Spring has come early to Tennessee. Winter was ambivalent this year, barely showing up, an unfortunate portent to a wicked summer. I spent the day weeding: the peony bed, the perennial bed, and then the garden beds. It’s the best kind of work, weeding. Mindless and repetitive, it leaves the imagination free to meander all sorts of places. While digging up crabgrass and dandelions in the peony bed, I was planning my summer adventures; perhaps a week at the beach with the family, maybe a writing workshop, or a fly fishing expedition with Tim at the White River in Arkansas. Luckily, I came out of my reverie just before whacking the tips off a little green furl of dinner plate dahlia poking its fingers up through the soil. Every Spring, the sight of green plants, wakened and stretching themselves toward the sun creates a small renewal in me. In that moment, the darkness of winter with its unrelenting grayness and its damp clammy chill vanishes. Like the peony and the dahlia, my hopeful heart is resurrected.

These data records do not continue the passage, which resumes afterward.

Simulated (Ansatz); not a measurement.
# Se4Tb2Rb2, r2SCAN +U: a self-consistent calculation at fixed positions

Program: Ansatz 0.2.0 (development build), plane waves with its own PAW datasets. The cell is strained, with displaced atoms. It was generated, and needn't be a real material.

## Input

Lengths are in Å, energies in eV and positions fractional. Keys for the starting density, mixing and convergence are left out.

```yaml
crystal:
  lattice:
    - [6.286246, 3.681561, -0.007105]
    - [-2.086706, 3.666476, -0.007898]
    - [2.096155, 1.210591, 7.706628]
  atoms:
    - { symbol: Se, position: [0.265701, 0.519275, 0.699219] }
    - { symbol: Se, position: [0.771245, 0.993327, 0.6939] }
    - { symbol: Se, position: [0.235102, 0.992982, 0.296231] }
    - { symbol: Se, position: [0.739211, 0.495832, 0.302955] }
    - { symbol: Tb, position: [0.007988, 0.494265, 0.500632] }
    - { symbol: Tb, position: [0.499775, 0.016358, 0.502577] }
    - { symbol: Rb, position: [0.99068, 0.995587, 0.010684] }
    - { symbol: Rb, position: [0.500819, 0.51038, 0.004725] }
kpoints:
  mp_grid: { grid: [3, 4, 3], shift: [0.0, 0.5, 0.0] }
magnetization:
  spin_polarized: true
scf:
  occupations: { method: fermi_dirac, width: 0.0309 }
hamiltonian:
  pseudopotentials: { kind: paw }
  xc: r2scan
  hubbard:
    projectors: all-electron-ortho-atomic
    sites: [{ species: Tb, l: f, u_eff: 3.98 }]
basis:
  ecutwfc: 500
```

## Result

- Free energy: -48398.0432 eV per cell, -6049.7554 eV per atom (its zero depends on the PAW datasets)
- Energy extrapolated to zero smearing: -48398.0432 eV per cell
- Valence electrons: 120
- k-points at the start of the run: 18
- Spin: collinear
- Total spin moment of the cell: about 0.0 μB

The appearance of green shoots and sprouting things, with their death defying acts of renewal, emboldens gardeners, both the novice and the expert. Each year I choose a new vegetable to plant, something I have never tasted before, convinced it will flourish. If the peony which I have completely neglected since cutting the last fat flower in September can reappear with such vigor, surely a vegetable that I lavish with attention all summer will thrive. This year’s pick is pineapple tomatillos. They are supposed to taste like just like a pineapple, and since my locavore tendencies preclude my buying pineapple at the grocery, I’ve got big hopes for this little veggie.
That furl of dahlia pushing its determined limbs up through the Tennessee clay reminds me to pay attention to things that are easily gotten, little bits of beauty around me that are either free or darn inexpensive. Things like the sounds of wind chimes floating around on the breeze, the smell of freshly turned earth, the wiggle-twist of earthworms doing their good garden labor, unpaid. The outrageous purple-ruby of the random redbud tree in the woods behind the garden makes me hungry for beauty everywhere. So I plant flowers in between the lettuces from seed heads that I pilfered while walking through the garden at the Biltmore Estate last fall: hollyhocks and strawflowers and black-eyed-susans. I repaint the bedroom, plant petunias, and hang a glass globe from a shepherd’s crook in the garlic bed.
If Spring had a billboard it would read GO BIG FOR BEAUTY. Beauty is easily gotten if you aren’t focused on glamour. Forget about the plants in the seed catalogues. Yours won’t look like that anymore than you will look like the Victoria Secret model just because you cough up a small fortune for the underwear. Your plants will look a bit more like you; slightly stooped and a bit ragged at the edges, but sturdy and useful. In a word, Beautiful.